PoliticsNovember 27, 2022

What happens when MPs ‘entrench’ legislation, and why does it matter?

(Image: Archi Banal)
(Image: Archi Banal)

A newly added provision to the three waters bill is a potentially momentous change to how law is made, explains Andrew Geddis.

On Wednesday night last week, something very unusual happened while parliament was busy making law. MPs from the Green and Labour parties banded together to make it much more difficult for a part of the government’s controversial “three waters” policy to ever be changed, or even removed altogether. Should future MPs want to smooth the way towards privatising the government’s new bodies for managing our water resources, they’ll have to get 60% support in parliament to do so.

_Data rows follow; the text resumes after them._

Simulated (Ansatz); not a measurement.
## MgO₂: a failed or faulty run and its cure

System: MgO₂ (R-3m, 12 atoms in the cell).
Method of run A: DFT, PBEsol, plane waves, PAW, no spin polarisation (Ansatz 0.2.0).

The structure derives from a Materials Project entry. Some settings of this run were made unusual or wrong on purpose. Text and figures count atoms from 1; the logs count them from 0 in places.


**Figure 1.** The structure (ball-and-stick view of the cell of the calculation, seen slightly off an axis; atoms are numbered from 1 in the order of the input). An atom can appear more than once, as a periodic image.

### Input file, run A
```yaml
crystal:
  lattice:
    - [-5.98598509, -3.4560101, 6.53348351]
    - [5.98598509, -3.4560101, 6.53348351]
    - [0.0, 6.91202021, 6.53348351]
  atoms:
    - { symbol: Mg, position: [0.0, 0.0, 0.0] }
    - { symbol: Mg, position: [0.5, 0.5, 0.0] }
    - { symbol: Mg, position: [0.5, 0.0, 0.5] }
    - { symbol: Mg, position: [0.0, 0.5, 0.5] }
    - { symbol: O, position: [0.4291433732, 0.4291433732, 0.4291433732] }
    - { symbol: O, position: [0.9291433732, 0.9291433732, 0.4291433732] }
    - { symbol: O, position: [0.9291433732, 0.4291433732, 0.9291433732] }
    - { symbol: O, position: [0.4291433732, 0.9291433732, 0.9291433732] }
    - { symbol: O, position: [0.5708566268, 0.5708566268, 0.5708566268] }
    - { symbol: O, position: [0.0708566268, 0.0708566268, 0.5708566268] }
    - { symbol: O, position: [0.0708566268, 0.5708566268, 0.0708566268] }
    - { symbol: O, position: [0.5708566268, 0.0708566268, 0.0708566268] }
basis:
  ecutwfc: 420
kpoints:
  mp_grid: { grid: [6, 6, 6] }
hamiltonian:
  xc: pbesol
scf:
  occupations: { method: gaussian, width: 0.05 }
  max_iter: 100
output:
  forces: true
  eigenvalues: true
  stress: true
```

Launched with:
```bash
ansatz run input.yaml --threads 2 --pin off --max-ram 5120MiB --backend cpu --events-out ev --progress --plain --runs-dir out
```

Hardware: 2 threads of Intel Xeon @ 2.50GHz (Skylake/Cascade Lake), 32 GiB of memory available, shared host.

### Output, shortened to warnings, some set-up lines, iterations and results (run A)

That is unusual because, in the normal course of things, today’s MPs undertake their law-making job knowing that tomorrow’s MPs are free to come along and undo whatever they decide. That’s a key part of our constitutional set up. We make our parliament “supreme” in the sense that a bare majority of its MPs can enact any law they want on any subject they want. However, we temper that power somewhat by saying that a future bare majority of MPs, perhaps elected by future voters, can revisit any of those laws and change them to reflect what they now think best.

This approach is rooted in ongoing democratic accountability. Electing MPs entrusts them with overall law-making power, which we then evaluate at subsequent election. If we disapprove of how that power has been used, we can pick another lot of MPs, who can use their law-making powers to fix things up. Should the majority viewpoint change, then the law can easily change along with it. Parliament’s law-making power is vast, but it is always contingent.

The debating chamber at parliament. Photo: Parliament.nz

Now, the keen eyed will have spotted the “normal course of things” wriggle room in the above account. For there is one part of the laws of Aotearoa New Zealand where this simple – even simplistic – account does not apply.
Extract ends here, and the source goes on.